Ariel Sharon Booed! To the Right of Most American Jewry but Far to the Left of AIPAC Style Radical Extremists

Israeli PM faces restive U.S. Jews - (United Press International): "Israeli PM faces restive U.S. Jews

By Philip Turner
Washington, DC, May. 23 (UPI) -- After being booed by right-wing Jewish activists at a rally to promote his Gaza withdrawal plan Sunday in New York City, Israeli Prime Minister Ariel Sharon is scheduled to conclude his U.S. speaking tour Tuesday evening addressing to the annual policy conference of the American Israeli Public Affairs Committee.

Sharon's plan to evacuate 25 Jewish settlements in Gaza has angered religious-nationalists in Israel and the United States. Prior to giving a speech to a crowd of 1,000 supporters at Baruch College Sunday, he was heckled by activists protesting what they feel is his weakening stance in Gaza.

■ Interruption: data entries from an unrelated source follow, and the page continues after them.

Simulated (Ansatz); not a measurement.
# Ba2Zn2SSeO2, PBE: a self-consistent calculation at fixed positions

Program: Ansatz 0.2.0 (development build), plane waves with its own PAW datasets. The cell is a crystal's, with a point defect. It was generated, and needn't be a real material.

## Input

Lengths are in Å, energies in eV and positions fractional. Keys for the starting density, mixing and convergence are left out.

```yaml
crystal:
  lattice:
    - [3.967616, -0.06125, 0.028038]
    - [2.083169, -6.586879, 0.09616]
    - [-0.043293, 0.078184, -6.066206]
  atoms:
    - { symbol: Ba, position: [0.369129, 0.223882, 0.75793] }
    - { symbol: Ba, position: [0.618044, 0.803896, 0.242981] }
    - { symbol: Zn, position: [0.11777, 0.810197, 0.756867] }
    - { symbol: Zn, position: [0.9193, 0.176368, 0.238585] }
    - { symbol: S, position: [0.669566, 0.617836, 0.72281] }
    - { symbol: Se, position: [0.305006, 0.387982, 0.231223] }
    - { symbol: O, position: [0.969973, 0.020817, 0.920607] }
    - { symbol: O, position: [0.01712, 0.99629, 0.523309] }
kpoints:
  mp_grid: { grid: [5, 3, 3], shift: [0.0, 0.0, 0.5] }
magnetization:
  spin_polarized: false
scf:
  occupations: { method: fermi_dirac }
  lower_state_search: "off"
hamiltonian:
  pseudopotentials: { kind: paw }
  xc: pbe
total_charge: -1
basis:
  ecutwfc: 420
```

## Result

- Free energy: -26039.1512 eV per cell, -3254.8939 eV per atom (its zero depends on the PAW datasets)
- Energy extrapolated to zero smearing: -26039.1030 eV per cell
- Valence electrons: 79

One heckler interrupted Sharon's speech by tearing open his jacket to reveal an anti-withdrawal T-shirt. Sharon told the crowd, "I usually handle these things myself," as the protesters were whisked away by security.

Sharon is on a private trip to the United States. He will not meet officially with the Bush administration during the visit.

Experts predicted a generally supportive reception from AIPAC contributors and activists during their annual high-profile policy meeting that ends Tuesday. They said Sharon needed the support of pro-Israeli American political groups as the Aug. 15-16 withdrawal dates draw nearer.

Sharon has said his plan is the best way to open up a peaceful dialect with Palestinians. His current trip to the United States is an effort to galvanize support from what Sharon recognizes as the important pro-Israeli Jewish groups in American politics.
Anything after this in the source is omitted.